Book review: ‘Patron Saint of Lost Dogs’ by Nick Trout

Dr. Cyrus Mills, a veterinary pathologist, has an agenda: Sell his father’s failing veterinary practice and at least get enough for it to pay all his father’s bills. Easier said than done.

Mills has to return to his small rural hometown, Eden Falls, Vermont. He had left fifteen years before when his father decreed he be sent to a boarding school in South Carolina for his freshman year of high school. Mills had not been back to his hometown since. Not even for his beloved mother’s funeral — his father didn’t tell him she had died until after she was buried. So he had not felt the need to attend his father’s funeral either. Cyrus had felt the need to change his last name from Cobb to Mills, his mother’s maiden name.

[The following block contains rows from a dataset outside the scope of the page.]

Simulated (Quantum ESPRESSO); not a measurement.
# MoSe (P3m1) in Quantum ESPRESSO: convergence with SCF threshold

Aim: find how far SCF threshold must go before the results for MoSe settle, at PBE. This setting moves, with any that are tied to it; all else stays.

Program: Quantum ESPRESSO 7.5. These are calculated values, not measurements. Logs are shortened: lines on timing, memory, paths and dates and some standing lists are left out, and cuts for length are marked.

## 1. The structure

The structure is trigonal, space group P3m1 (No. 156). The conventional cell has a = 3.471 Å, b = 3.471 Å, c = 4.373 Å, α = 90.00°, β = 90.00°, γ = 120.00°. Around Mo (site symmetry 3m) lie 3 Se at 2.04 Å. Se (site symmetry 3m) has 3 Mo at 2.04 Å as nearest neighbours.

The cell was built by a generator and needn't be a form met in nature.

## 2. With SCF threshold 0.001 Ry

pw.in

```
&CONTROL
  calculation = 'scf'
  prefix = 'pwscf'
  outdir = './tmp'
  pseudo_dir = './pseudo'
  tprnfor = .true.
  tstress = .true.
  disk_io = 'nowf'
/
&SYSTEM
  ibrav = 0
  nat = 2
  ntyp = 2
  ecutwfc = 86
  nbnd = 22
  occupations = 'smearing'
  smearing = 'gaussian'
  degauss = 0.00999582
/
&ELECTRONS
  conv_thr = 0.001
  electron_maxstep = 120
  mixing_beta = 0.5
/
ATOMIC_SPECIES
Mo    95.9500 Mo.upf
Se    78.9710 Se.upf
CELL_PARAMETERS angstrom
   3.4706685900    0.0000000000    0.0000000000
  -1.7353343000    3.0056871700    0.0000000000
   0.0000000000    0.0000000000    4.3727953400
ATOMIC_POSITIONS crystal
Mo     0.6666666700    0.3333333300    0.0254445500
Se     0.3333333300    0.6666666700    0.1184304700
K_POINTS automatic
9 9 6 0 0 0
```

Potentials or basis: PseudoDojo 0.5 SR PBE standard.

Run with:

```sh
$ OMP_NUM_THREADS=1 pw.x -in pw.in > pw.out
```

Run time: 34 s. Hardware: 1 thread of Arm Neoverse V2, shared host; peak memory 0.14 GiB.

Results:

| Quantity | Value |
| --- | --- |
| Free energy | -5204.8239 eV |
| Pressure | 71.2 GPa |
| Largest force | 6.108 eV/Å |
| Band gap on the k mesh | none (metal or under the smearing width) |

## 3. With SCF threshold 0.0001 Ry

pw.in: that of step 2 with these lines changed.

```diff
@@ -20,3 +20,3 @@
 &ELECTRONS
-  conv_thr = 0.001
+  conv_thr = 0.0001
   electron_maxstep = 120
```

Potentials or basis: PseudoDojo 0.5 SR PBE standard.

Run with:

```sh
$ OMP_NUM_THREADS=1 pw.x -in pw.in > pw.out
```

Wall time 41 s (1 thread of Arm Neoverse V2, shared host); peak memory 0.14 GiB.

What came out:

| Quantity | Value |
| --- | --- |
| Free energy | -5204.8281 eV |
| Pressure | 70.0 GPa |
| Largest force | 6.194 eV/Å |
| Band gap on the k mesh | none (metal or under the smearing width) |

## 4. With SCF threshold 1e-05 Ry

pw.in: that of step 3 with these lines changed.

Everybody in town loved Dr. Bobby Cobb, Cyrus’s father. He was the kindest veterinarian; he treated their pets better than most doctors treated people. He always was available day or night, to help with any crisis. He gave out free animal food to clients who struggled with affording it. And he extended credit in lieu of payments. Now the practice was deep in debt with antiquated equipment and hardly any supplies. The bills were very high and funds were very low. Those people had no clue how Dr. Cobb had neglected his wife and son while taking care of business. He was a terrible husband and father.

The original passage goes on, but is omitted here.